Market Organization and Management

After the initial farmers market start-up and planning, it will be time to look at how to organize your market, so that everything runs smoothly throughout the season. Whether you will be the manager of the market, or if you hire someone else for that role, having a strongly organized market will make selling at the market more attractive to vendors and will increase visitors to the market, as well.   

Review the tabs below to learn more about the best practices for organizing and managing a farmers market.  

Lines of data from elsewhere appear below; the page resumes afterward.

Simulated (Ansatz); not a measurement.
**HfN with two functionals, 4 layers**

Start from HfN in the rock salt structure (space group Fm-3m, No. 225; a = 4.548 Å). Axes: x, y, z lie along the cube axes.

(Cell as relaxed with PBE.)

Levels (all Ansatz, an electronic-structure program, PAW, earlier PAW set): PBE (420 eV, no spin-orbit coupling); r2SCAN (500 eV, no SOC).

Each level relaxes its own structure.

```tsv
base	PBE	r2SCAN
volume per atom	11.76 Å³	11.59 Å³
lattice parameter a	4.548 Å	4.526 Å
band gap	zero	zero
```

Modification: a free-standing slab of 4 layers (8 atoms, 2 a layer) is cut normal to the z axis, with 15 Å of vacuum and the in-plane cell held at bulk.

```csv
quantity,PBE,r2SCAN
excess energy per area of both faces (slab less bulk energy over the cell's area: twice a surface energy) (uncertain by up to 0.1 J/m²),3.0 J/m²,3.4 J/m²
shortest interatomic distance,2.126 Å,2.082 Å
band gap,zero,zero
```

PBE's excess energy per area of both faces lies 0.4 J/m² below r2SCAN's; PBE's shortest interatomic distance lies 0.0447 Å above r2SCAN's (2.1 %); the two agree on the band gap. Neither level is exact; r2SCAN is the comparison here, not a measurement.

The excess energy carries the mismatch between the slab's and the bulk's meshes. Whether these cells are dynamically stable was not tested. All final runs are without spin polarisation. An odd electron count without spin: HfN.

At some point in your market’s development, you will want to decide what sort of management structure to adopt. The structure will dictate many aspects of the market, including how decisions are made and who is authorized to make them. It is particularly important to have vendor involvement in this decision because they will be directly affected by the structure. Vendors who have an equal voice in how the market operates tend to be more invested in making the market work and more dedicated to the market’s mission.

Voluntary Structure

Most markets, especially during their startup, operate informally with a few key volunteers or a steering committee. There are few, if any, rules that govern the group, and decisions are made by consensus. As the market evolves, it can be beneficial to establish a voluntary board to oversee the market. Establishing a board of directors and developing a set of rules or bylaws provides a roadmap for how the market will operate, clarifies how decisions are made, and helps establish continuity for the market. This structure can also provide something to fall back on if a question or dispute arises in relation to the market. 

Sponsoring Agency Structure 

Some Montana markets operate under the management of another community organization or agency. This can be a successful strategy because the market benefits from the management capabilities and financial assistance of the sponsoring organization. The sponsoring organization may provide funding for a market manager, or the market may be part of the duties of someone in the sponsoring organization. 

Nonprofit Structure

Because of the formality of establishing a nonprofit and the associated filing fee, most markets do not seek to become a nonprofit in their startup years but may find it advantageous as the market evolves. To incorporate your farmers market as a nonprofit organization, you must apply to the IRS for nonprofit status (often called 501(c)3 status) and then file Articles of Incorporation with the Montana Secretary of State’s Office. Nonprofits are governed by a board of directors and follow a set of by-laws developed by the board about how the organization must operate. 


Pick a Business Structure, Farmers Market Legal Toolkit Website 

Boards and Advisory Committees, Washington State Farmers Market Management Toolkit Website  

Governance as a Risk Management Tool, Farmers Market Legal Toolkit Website 

Keeping Market Records and Creating a Legacy Binder 

Regardless of how you choose to organize your market, you will want to pay special attention to your market records. These records show how your market has developed and how it is managed and can serve as a useful evaluation tool as your market grows and matures. Records are especially important for transferring the market’s operation to new volunteers, managers, staff, or the board of directors. Many markets create something called a legacy binder, which the Farmers Market Legal Toolkit describes as a “collection of files and documents, both current and historical, about the farmers market.” The legacy binder can be a physical binder but consider also, or instead, creating a digital copy of the documents (using Dropbox, Google Drive, or another cloud service) so that they can be easily shared, stored, and updated. 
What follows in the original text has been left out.